The broadband router and other always-on devices

A modern home hums with devices that never switch off: the broadband router, the smart speaker, the doorbell, the various little boxes with a standby light. None of them draws much at any one moment, but running every hour of every day, the constant loads add up to a real, if modest, slice of the electricity bill. Knowing which are worth leaving on, and which are quietly wasteful, keeps that slice in proportion.

What the router costs

A broadband router draws only a handful of watts, but because it typically runs around the clock those watts accumulate into a steady annual figure, the kind of small constant load that the running cost calculator shows is more than the moment-to-moment draw suggests. It is not a large cost, comfortably in the every-little-helps category rather than among the heavy hitters, but it is real, and it is the archetype of the always-on device: trivial per hour, noticeable per year.

Why people leave it on, and when that is right

Routers are usually left on permanently for good reasons. They take a few minutes to reconnect, some home services such as internet-connected security cameras, smart heating or a landline that runs over broadband depend on the connection staying up, and frequent power cycling does the hardware no favours. For a household that uses the connection through the day, or relies on always-connected devices, leaving the router on is the sensible choice and the small running cost is the price of the convenience. There is little point switching it off for the sake of pennies if it disrupts things you rely on.

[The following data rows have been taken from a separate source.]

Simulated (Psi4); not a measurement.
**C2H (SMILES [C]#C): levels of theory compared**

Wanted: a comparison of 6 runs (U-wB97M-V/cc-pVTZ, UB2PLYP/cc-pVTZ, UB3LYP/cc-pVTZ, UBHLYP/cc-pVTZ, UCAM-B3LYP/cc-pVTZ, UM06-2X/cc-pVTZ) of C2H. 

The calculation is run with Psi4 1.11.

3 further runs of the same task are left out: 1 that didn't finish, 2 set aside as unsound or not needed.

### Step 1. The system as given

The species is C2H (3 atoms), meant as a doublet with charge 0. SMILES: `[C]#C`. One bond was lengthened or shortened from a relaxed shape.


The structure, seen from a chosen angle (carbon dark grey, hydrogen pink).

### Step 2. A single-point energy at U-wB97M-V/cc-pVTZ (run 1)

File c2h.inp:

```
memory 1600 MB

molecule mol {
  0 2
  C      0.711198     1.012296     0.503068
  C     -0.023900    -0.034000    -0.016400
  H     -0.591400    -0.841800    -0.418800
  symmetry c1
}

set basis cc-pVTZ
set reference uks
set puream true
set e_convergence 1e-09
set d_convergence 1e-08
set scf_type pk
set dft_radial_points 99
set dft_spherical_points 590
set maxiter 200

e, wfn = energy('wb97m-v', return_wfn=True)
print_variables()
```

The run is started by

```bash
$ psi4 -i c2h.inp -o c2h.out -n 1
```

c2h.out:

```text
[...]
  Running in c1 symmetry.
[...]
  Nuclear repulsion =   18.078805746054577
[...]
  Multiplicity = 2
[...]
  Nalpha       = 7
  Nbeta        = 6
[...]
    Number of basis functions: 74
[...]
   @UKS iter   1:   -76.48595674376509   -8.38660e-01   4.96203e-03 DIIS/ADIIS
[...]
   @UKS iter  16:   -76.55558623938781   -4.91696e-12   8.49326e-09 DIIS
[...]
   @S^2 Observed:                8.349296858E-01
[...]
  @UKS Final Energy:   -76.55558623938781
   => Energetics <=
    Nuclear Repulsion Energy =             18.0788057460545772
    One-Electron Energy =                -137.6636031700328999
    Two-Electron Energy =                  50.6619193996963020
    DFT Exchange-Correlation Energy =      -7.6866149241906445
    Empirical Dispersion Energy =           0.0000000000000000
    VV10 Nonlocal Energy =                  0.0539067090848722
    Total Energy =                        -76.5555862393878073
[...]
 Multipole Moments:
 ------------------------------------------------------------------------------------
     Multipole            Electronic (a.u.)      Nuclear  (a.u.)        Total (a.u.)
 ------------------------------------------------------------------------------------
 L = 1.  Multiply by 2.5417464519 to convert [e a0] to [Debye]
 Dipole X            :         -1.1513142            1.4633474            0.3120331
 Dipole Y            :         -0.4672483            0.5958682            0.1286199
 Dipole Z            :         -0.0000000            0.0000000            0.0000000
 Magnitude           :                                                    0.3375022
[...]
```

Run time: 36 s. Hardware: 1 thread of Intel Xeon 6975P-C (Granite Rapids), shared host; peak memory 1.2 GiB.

When switching off is worth it

The case for turning it off is narrow but real. If the house is genuinely empty and nothing depends on the connection, for instance overnight in a home with no smart devices or while away on holiday, switching the router off saves its standing draw and is fine for the hardware over those longer breaks. The judgement is simply whether anything needs it while you are not there. For most connected homes the answer is yes for short absences and no for long ones, so the holiday switch-off is the main opportunity.

The other always-on bits

Beyond the router sit the smart speakers, the voice assistants, the video doorbell, the standby lights on chargers and appliances, and the clocks on the oven and microwave. Individually each is tiny; collectively they form the baseline load your house draws even when you are doing nothing. The honest position, set out more fully in the standby power guide, is that this baseline is worth a tidy-up but not an obsession. Find the genuinely thirsty always-on devices with a plug-in monitor and deal with those; leave the truly trivial ones be.

Keeping it in proportion

The always-on loads are a useful reminder of the principle running through this whole site: chase the big users first. The router and its companions are worth knowing about and tidying where it costs you nothing, but they will never rival the heating, the hot water or the tumble dryer. Switch off the entertainment cluster at night, turn the router off when the house is empty for a stretch if nothing needs it, and then stop worrying about the small constant loads and put your effort where the real money goes.